So on that Sunday, when Pavlick saw the two children appear on the veranda with Mrs Kennedy, he had a change of heart. "I wished no harm," he said later, "to her and the children. I'd get him some other time at the church". So he never pulled the switch. He drove away. They caught him later and he was adjudged mentally disturbed, a lunatic and was put away for good.

I suppose every head of state, head of government, learns early on that much of the incoming mail is from deranged or aggrieved people. Though I wonder if any country can match the normal burden of the White House which received, addressed to the president, about 15,000 threatening or obscene letters a month. So, it takes certain bravery – if you don't have it, you must acquire it – for any monarch or president to mingle with ordinary people in the open.
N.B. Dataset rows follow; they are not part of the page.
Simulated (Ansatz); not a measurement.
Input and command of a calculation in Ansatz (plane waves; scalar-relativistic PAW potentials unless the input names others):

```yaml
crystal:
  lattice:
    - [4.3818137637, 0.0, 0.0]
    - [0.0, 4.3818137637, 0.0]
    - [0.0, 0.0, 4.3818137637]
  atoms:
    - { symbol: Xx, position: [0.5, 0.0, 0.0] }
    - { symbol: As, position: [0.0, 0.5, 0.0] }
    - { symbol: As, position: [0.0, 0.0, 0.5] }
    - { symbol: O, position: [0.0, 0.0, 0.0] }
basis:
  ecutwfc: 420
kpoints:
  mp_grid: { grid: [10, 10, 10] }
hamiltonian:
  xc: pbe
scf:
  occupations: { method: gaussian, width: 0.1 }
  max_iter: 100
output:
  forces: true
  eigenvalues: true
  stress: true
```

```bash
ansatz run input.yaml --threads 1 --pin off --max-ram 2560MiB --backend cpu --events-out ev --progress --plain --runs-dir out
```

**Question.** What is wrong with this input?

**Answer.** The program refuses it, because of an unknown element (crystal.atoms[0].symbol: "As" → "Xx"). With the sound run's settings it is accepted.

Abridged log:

The Soviet advance team insisted on maintaining this new custom of the spontaneous walkabout because they must know that, more than any other manifestation of glasnost, openness, it is the one that has captured the imagination and affection of every city, even in the Soviet Union, that Mr Gorbachev visits.

Mr Boris Yeltsin, the new president of the Russian republic who is, at the moment, a nuisance to Mr Gorbachev and may soon be a threat, has written an autobiography. In it he mocks Mr Gorbachev's "meet the people" stops, he says they're so well planned, that in some Soviet provinces local dissidents were taken into custody well in advance.

Let us hope so.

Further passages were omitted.